Re: [PATCH 04/12] writeback: switch to per-bdi threads forflushing data

From: Jens Axboe
Date: Mon May 25 2009 - 08:16:57 EST


On Mon, May 25 2009, Jan Kara wrote:
> On Mon 25-05-09 12:34:10, Jens Axboe wrote:
> > On Mon, May 25 2009, Jan Kara wrote:
> > > Hi Jens,
> > >
> > > I've noticed a few more things:
> > >
> > > On Mon 25-05-09 09:34:39, Jens Axboe wrote:
> > > > diff --git a/fs/fs-writeback.c b/fs/fs-writeback.c
> > > > index 1137408..7cb4d02 100644
> > > > --- a/fs/fs-writeback.c
> > > > +++ b/fs/fs-writeback.c
> > > > @@ -19,6 +19,8 @@
> > > > #include <linux/sched.h>
> > > > #include <linux/fs.h>
> > > > #include <linux/mm.h>
> > > > +#include <linux/kthread.h>
> > > > +#include <linux/freezer.h>
> > > > #include <linux/writeback.h>
> > > > #include <linux/blkdev.h>
> > > > #include <linux/backing-dev.h>
> > > > @@ -61,10 +63,193 @@ int writeback_in_progress(struct backing_dev_info *bdi)
> > > > */
> > > > static void writeback_release(struct backing_dev_info *bdi)
> > > > {
> > > > - BUG_ON(!writeback_in_progress(bdi));
> > > > + WARN_ON_ONCE(!writeback_in_progress(bdi));
> > > > + bdi->wb_arg.nr_pages = 0;
> > > > + bdi->wb_arg.sb = NULL;
> > > > clear_bit(BDI_pdflush, &bdi->state);
> > > > }
> > > >
> > > > +int bdi_start_writeback(struct backing_dev_info *bdi, struct super_block *sb,
> > > > + long nr_pages, enum writeback_sync_modes sync_mode)
> > > > +{
> > > > + /*
> > > > + * This only happens the first time someone kicks this bdi, so put
> > > > + * it out-of-line.
> > > > + */
> > > > + if (unlikely(!bdi->task)) {
> > > > + bdi_add_default_flusher_task(bdi);
> > > > + return 1;
> > > > + }
> > > > +
> > > > + if (writeback_acquire(bdi)) {
> > > > + bdi->wb_arg.nr_pages = nr_pages;
> > > > + bdi->wb_arg.sb = sb;
> > > > + bdi->wb_arg.sync_mode = sync_mode;
> > > > + /*
> > > > + * make above store seen before the task is woken
> > > > + */
> > > > + smp_mb();
> > > > + wake_up(&bdi->wait);
> > > > + }
> > > Hmm, wouldn't the interface be more useful if we could just pass down the
> > > whole writeback_control to the flusher threads?
> >
> > Yeah, that's what the later patch does too, when support for > 1 thread
> > has been added.
> Really? I cannot see it in the series. I see that later you introduce
> struct bdi_work but it still contains just nr_pages, sb_data and sync_mode.
> What I meant was we could include 'struct writeback_control' into the bdi
> (or bdi_work later) and just pass it down so that caller can have more
> finegrained control of what writeback the thread is going to perform
> (like nonblocking, older_than_this, maybe something else).

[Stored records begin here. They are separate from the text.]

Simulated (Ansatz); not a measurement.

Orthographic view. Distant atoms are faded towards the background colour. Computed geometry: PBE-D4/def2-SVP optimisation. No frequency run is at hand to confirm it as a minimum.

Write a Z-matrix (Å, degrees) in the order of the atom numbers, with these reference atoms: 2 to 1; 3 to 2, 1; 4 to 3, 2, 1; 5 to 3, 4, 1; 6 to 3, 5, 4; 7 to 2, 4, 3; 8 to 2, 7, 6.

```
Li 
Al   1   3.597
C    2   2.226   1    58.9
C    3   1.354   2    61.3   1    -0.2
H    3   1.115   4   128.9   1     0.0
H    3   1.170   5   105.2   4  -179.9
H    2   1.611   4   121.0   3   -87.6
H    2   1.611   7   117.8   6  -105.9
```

Oh, I don't pass wbc down, but I do pass it async. The problem with
passing down the wbc is that it is allocated on the stack. So if we do
that, then we pretty much have to serialize on that. And I want to avoid
that.

> > > > void generic_sync_sb_inodes(struct super_block *sb,
> > > > struct writeback_control *wbc)
> > > > {
> > > > - const int is_blkdev_sb = sb_is_blkdev_sb(sb);
> > > > - struct backing_dev_info *bdi;
> > > > -
> > > > - mutex_lock(&bdi_lock);
> > > > - list_for_each_entry(bdi, &bdi_list, bdi_list)
> > > > - generic_sync_bdi_inodes(bdi, wbc, sb, is_blkdev_sb);
> > > > - mutex_unlock(&bdi_lock);
> > > > + if (wbc->bdi)
> > > > + generic_sync_bdi_inodes(sb, wbc);
> > > > + else
> > > > + bdi_writeback_all(sb, wbc->nr_to_write, wbc->sync_mode);
> > > Hmm, you write in the changelog that bdi_writeback_all() writes inline
> > > now but AFAICS it still happens through the writeback threads. Which, on a
> > > second though probably *is* what we want because we want writeback to go in
> > > parallel on all devices we have.
> >
> > Note that this is patch 4, later it is sync. But yes, I think it should
> Ah, right. I missed that.
>
> > be async as well, but we do need a way to wait on the submitted work to
> > be processed in case of WB_SYNC_ALL.
> Yes, this is a bit complicated. You'd need some notification bdi_work is
> processed.

It was actually not that hard, I already did it. So right now
wb_writeback() does this:

while (work) {
get args;
clear pending;
do work;
};

If we just modify that to:

while (work) {
get args;
if (sync_mode == WB_SYNC_NONE)
clear pending;
do work;
if (sync_mode == WB_SYNC_ALL)
clear_pending;
};

We get notification when the work has actually been issued. Then we can
easily control whether or not to make a piece of work sync or not.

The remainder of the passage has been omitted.